Nurse hound shark Eleanor was snatched from the jaws of death by a restaurant owner and now graces the touch pool at the new aquarium in Qawra. Marvin Gauci, 34, spotted the shark at a fish shop in St Paul’s Bay three years ago when buying fish for his local restaurant, Tarragon.

He noticed that it was still breathing, so he asked the fishmonger to put it in his aquarium, but the fish floated belly up.

Mr Gauci quickly took it to his restaurant, where he has a large fish tank, and called a veterinarian, who told him to make a cut in its belly to release the air it swallowed while being taken out of the sea. When fish are pulled up they take in a lot of air, which can be let out through an incision in the air bladder.

Mr Gauci said the shark settled down in his tank and was eating from his hand a week later.

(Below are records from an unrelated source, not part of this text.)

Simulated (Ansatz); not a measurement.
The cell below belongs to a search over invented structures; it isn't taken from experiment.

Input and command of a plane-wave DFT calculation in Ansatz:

It has since grown by half a foot. Mr Gauci’s intention was to release it back in the sea once it recovered but he was worried it would not be able to survive.

So when he heard the aquarium was being built, he decided to donate it for conservation.

Yet Mr Gauci’s children – who named the shark Eleanor – pleaded with their father to put it back in the sea. They would stick papers with the words “save the shark” on the tank at his restaurant, he said.

In the touch pool at the national aquarium, Eleanor will be accompanied by cold water lobsters sourced from other local fish markets and species including meagre, damselfish and cleaver wrasse.

“I’m going to miss her. For the past three years she’s been feeding from my hand,” Mr Gauci said as he lifted Eleanor from the container used to transport her from his restaurant.

In a fish tank a few metres away, lobsters, which, like Eleanor, were saved from certain death at a supermarket last month, crawled around.

These spiny lobsters were doing well, aquarium curator Mike Hutchinson said, adding that two brought from local fish markets had cast off their old shell.

When lobsters shed their shell it was a sign that they were eating and growing well, he explained.

In another section of the aquarium, a three-week-old spotted cat shark wriggled around the tank hosting shark eggs brought from the Malta Aquaculture Research Centre in Fort San Luċjan, limits of Marsaxlokk, three months ago.

The nurse hound and small spotted-cat shark eggs from the centre are being conserved as part of a project by the Malta College of Arts, Science and Technology and Sharklab Malta. Mr Hutchinson noted the aquarium was already very popular, even though its official launch was three weeks away.

More than 2,000 fish will occupy the 26 tanks at the aquarium, which is still stocking up on different species. Its biggest tank hosts about 400, including eight black tip sharks, three horn sharks and six rays.

Mr Hutchinson noted that two residents – grey trigger fish – have laid eggs and if these hatched they would be the first of the species worldwide to hatch in an aquarium.